Nonsense. What does it mean? Often, very little. In an interview with Dave Grohl of the Foo Fighters, back in the mid-nineties, they were talking about a song the band had just released, the lyrics of which were quite childlike. “What does it mean?” the interviewer asked. Grohl was blindsided by the question. “Ermm … nothing.” he mumbled shyly. Then the video. “What about that green orb zipping about?” “Uh … maybe it's, like, evil, destroyed by the, uh, power of rock?” Ultimately, the song received a lot of airplay.
The provenance of the sinnlos goes back through the Beatles and Dadaists, jazz and surrealism, Lewis Carroll, Mervyn Peake, probably more before them. Nonsense has some superb synonyms, many of which sound like gobbledygook themselves. Tosh. Balderdash. Piffle. Codswallop.
I am very much a beginner at this, a kid nodding out to a feedback soliloquy. Well, what's the point in that? Sometimes it just sounds good, different.
“Why, it's bottled daftness, miss,” he replied, “nothing more.”

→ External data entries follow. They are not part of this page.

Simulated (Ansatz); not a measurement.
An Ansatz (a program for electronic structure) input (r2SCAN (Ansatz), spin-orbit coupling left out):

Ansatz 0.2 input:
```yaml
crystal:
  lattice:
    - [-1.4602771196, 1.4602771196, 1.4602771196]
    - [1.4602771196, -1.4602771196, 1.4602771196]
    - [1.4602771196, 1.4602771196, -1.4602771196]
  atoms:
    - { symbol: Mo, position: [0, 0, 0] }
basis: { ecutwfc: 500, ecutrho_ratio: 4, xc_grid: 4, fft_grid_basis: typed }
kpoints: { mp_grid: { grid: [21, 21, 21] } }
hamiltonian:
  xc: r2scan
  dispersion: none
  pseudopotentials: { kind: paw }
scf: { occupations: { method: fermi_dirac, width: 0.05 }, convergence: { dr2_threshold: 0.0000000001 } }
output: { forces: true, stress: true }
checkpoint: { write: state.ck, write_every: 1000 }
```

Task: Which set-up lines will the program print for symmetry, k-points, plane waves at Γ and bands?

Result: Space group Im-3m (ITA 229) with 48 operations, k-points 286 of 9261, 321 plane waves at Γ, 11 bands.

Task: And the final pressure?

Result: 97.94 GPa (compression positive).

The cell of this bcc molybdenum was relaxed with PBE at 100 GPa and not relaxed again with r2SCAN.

How to write a song in the style of sixties English psychedelia: preface the hallmarks of parochial living with adjectives of modern confectionery: the liquorice people living fruit-pastille lives, lollipop ladies 'neath opal fruit skies.
What's that? Maybe nothing, maybe something. Hopefully a scene resplendent in colour.
The Joy Of Silliness
“Today I am fifty-one, fifty-one! And tomorrow I shall be nineteen, nineteen!”
– Juniper-Martha Faraday Foxtrot-Brown
Playing with the boundaries of the sensible can give a little insight into the mechanics of writing. At a writers’ meetup I said to one of the guys there that when I can't think of the right word, I make one up. I might also put in the wrong word, some random thing that pops into my head and which seems to fit. The guy nodded, and backed away. We’ve not spoken since.
A little daub of nonsense can brighten up a day, make it pop. Use sparingly.
“What does it mean? What does it mean?”
My mind is a rather cartoonish thing. All sorts of pointless gizmos reside in there. It was an issue at school; my reports said things like “would achieve higher marks if only he'd stop daydreaming”. I tried to squash it out; really, I did. I adopted the poe-faced look of the serious worker. I chin-stroked and nit-picked and went 'harrumph!’, but in the end, all that nonsense – it was just too much fun.